“Government is the great fiction through which everyone endeavors to live at the expense of everyone else.” — Frederic Bastiat.

Contrary to popular belief, the citizen initiative process is not inherently – or even incidentally – conservative.  Like government, the initiative is merely a reflection of the attitudes and principles of the people.

Today, the people are not conservative – skeptical, irascible or cynical, perhaps, but not conservative.

Long ago when the populace did not expect much from government, government’s ineptitude caused fewer problems.  Now, as more people expect government to do more, government’s “doing” constantly causes newer, bigger problems to replace the older, smaller ones it set out to solve.

One day, people will surely recognize that, as P.J. O’Rourke says, “giving money and power to government is like giving whiskey and car keys to teenage boys.”

Then, perhaps, they will finally rise up and say to their elected officials — of both parties: “I accept that we will always have problems and inequality, with or without government, but because you take my hard-earned money and squander it on bridges to nowhere and feckless financial bailouts, I prefer to keep my paycheck and cut yours.”

Today, voters are more likely to use the initiative process to constrain and burden each other than to limit government.

In Colorado, the last initiative that clearly protected the rights of the people and constrained government was the Taxpayers Bill of Rights, passed in 1992. Like it or not, TABOR undeniably shifted power to the people by giving them a right to vote on tax increases and away from government by constraining its ability to spend.

In the 16 years since, most enacted initiatives have made government bigger, increased the burden on taxpayers, and reduced the freedoms of the people.
Two initiatives on this year’s ballot, Amendments 51 and 58, would increase state government spending by more than $500 million a year and lock in existing government spending on another $500 million.

Amendment 51 would increase the state sales tax to provide a new guaranteed entitlement at taxpayer expense for the developmentally disabled. Moreover, it would require that state government spend these new funds, plus all money currently budgeted for the developmentally disabled, on these programs and nothing else in the future.

A few years back we were told that state government’s budget crisis was the product of conflicting inflexible spending mandates.  Apparently, advocates of Amendment 51 weren’t paying attention, because this is another inflexible spending mandate.

Perhaps more should be spent on programs for the developmentally disabled.  If so, it should be up to the legislature to prioritize and reduce spending on less worthwhile programs.

Next, there’s Amendment 58 which would increase energy taxes by $321 million a year to pay, mostly, for Gov. Ritter’s new college scholarship program. While this tax will be collected by oil and gas companies, anyone who understands Economics 101 knows that corporations have no choice but to pass along new taxes to consumers.

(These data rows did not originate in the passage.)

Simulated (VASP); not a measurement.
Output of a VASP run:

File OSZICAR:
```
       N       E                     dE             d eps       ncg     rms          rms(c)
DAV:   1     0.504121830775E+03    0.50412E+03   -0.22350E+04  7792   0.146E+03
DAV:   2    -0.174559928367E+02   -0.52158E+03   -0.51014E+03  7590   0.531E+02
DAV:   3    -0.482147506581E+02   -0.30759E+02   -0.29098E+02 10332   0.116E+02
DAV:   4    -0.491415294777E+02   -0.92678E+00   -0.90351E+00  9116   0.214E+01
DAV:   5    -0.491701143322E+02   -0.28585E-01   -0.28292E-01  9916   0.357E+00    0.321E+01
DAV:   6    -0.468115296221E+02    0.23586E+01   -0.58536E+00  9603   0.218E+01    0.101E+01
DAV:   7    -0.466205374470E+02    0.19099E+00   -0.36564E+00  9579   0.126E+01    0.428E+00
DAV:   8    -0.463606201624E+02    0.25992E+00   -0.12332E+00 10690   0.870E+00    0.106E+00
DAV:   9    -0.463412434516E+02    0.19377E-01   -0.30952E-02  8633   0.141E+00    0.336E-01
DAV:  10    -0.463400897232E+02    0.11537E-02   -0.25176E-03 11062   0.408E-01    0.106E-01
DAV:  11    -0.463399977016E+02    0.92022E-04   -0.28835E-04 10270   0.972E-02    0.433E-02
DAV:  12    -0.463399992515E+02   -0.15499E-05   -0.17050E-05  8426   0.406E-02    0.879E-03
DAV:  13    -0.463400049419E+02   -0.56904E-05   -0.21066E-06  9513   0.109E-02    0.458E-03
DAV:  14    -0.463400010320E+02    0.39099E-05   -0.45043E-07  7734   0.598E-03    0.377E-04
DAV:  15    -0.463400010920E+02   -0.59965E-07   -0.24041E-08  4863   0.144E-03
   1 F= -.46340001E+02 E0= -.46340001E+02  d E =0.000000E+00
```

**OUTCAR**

Finally, there’s Referendum O which offers a glimmer of hope for fewer such shenanigans in the future.  Colorado’s constitution looks more like a phone book than a simple statement of principle.  Ref O increases the amount of signatures needed for a constitutional amendment and requires those signatures to come from all seven congressional districts.

To encourage amendments to statutes instead, Ref O would allow more time to collect signatures and prohibit the legislature from amending citizen initiatives for five years, except with a two-thirds vote.

Though the initiative process provides a necessary check on recalcitrant government, it is all too susceptible to those who simply want more from government but want someone else to pay for it.